Sunday, March 07, 2004



My Name is Adelpho

not really, but wouldn't that be cool if i was named adelpho?

I really do think it would be extra cool.

I've also learned that attempting to go to Peets in the morning before i drive off to San Jose to work is pretty much an impossibility. Why didn't i think of that before?


it's a rough situation. for sure.
people waiting in a long-ass line. it's bullshit.

this heater that's supposed to be working but doesn't also sucks.
I tell you, it's just not fair.

I met someone from Copenhagen the other night.
She told me a long and fairly detailed story concerning the fact that she's got a broken heart (awwwwwwww, right?)
what is it about my face that says "you can tell me a long detailed story, and i will listen."? not to say that i don't like it.
in fact, i rather do enjoy it.

but i sometimes wonder what it is about me, you know?
i have a caring look in mine eye?
maybe so.
or maybe it's my glowing aura, shining light on you from above.

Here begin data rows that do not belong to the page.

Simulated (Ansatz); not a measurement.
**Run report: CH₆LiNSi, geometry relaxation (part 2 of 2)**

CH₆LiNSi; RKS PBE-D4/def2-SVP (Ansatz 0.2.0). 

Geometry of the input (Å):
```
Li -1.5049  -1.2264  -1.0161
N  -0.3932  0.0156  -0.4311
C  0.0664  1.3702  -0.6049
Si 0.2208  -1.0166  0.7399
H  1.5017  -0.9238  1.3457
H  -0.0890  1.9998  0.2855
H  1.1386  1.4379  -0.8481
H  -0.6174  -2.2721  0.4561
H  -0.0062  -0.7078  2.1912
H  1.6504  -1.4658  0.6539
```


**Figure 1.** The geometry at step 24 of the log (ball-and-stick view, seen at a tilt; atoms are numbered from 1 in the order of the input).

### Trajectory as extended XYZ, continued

enchanted. enchanting too, no?


so earlier this fine evening, ms. tina b and i traveled to a distant land called Alameda, a wondrous place overflowing with milk, honey and biscuits. we traveled this distance to visit an important place: the video store.
Video Maniacs to be precise.

And this fucker who works behind the counter is one of those classic video store clerks, the guys that know every single damn frame of every damn movie that's come out in the last 50 or so years. geeky surly fuck who gives you attitude if you don't have your card with you. or slams the cases down when he's a bit distressed.
or being tersely insistent that a woman break out her driver license because she "hadn't rented here in nearly three years and we have a policy."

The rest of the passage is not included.